Question

A 5.0 m mol d \[{m^{ - 3}}\] aqueous solution of KCl has a conductance of 0.55 mS when measured in a cell of cell constant 1.3 \[c{m^{ - 1}}\]. What is the molar conductivity of this solution ?(Round off to the nearest integer).

Answer 1

Hint: Molar conductivity is the conductance property of a solution containing one mole of an electrolyte. It is a function of the ionic strength of a solution or the concentration of the particular ionic salt. In other words, molar conductivity can be defined as the conducting power of all the ions that are formed by dissolving a unit mole of an electrolyte in a solution. Molar conductivity is a property of an electrolyte solution that is used to determine the efficiency with which an electrolyte conducts electricity in a solution. Hence, it is not a constant.

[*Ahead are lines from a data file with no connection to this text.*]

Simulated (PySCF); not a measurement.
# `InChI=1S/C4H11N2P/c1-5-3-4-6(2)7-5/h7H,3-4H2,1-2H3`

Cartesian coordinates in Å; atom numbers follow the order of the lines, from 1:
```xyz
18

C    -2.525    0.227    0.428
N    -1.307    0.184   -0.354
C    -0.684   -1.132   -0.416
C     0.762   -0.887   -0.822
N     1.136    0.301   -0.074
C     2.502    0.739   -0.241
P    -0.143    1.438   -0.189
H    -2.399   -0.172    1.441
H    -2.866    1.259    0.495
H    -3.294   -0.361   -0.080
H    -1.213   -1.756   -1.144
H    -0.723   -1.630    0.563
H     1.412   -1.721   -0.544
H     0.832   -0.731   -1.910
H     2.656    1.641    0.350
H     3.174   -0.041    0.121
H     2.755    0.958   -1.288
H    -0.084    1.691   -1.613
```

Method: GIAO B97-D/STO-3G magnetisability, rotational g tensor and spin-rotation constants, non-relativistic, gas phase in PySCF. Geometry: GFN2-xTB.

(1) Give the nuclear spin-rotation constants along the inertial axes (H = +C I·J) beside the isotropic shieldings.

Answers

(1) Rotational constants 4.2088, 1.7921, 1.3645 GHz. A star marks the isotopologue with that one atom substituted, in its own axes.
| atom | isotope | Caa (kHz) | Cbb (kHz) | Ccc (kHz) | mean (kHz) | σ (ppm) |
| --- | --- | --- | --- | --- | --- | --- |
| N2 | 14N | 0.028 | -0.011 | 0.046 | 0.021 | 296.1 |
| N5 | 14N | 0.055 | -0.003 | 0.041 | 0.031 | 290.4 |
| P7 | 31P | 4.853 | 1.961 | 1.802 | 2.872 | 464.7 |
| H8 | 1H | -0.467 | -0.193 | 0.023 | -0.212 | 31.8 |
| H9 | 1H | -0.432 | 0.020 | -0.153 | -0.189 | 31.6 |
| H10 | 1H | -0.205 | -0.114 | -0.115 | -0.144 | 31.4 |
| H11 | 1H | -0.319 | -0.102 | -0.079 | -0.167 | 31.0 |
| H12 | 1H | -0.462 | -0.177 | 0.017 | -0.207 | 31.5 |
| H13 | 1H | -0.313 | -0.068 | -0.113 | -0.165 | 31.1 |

Complete Step by Step Solution:
\[{\lambda _M} = \dfrac{K}{C}\] is the equation used to denote the molar conductivity of a solution. Here, “K” stand for the specific conductivity and “c” stands for the concentration in mole per litre.
\[{G_{KCl}}\] = 0.55 mS = 55 \[ \times {10^{ - 5}}\]s
Cell constant = \[\dfrac{I}{A} = 1.3c{m^{ - 1}}\]
\[{\lambda _M}\] = ??
\[K = G(\dfrac{I}{A}) = 55 \times {10^{ - 5 \times 1.3}}S\]\[c{m^{ - 1}}\]
\[{\lambda _M} = \dfrac{{K \times 1000}}{{Molarity}} = \dfrac{{55 \times 1.3 \times {{10}^{ - 5}} \times 1000}}{{5 \times {{10}^{ - 3}}}}\]
\[{\lambda _M} = 11 \times 1.3 \times 10 = 11 \times 13 = 143\]S \[c{m^2}\] \[mo{l^{ - 1}}\]
\[{\lambda _M} = \dfrac{{143 \times 1000 \times {{10}^{ - 3}}S}}{{{{({{10}^{ - 2}}m)}^{ - 2}}}}mo{l^{ - 1}}\]
\[{\lambda _M} = 143 \times 1000 \times {10^{ - 4}}(ms){m^2}mo{l^{ - 1}}\]
\[{\lambda _M} = 14.3(ms){m^2}mo{l^{ - 1}}\]
Therefore, after rounding off to the nearest integer we get the answer as \[{\lambda _M} = 14(ms){m^2}mo{l^{ - 1}}\].

Note: The conducting power of all the ions created by dissolving one mole of an electrolyte in the solution is the general definition of molar conductivity. With a fall in concentration or an increase in dilution, the molar conductivity of both weak and strong electrolytes increases. We know that molar conductivity is the conductivity offered by a unit mole of ions. Even after dilution, considering the same unit mole of ions are present in the solution, the increased dilution results in the dissociation of more electrolytes into ions, and effectively the number of active ions in the solution is increased. Therefore, these active ions impart more conductivity.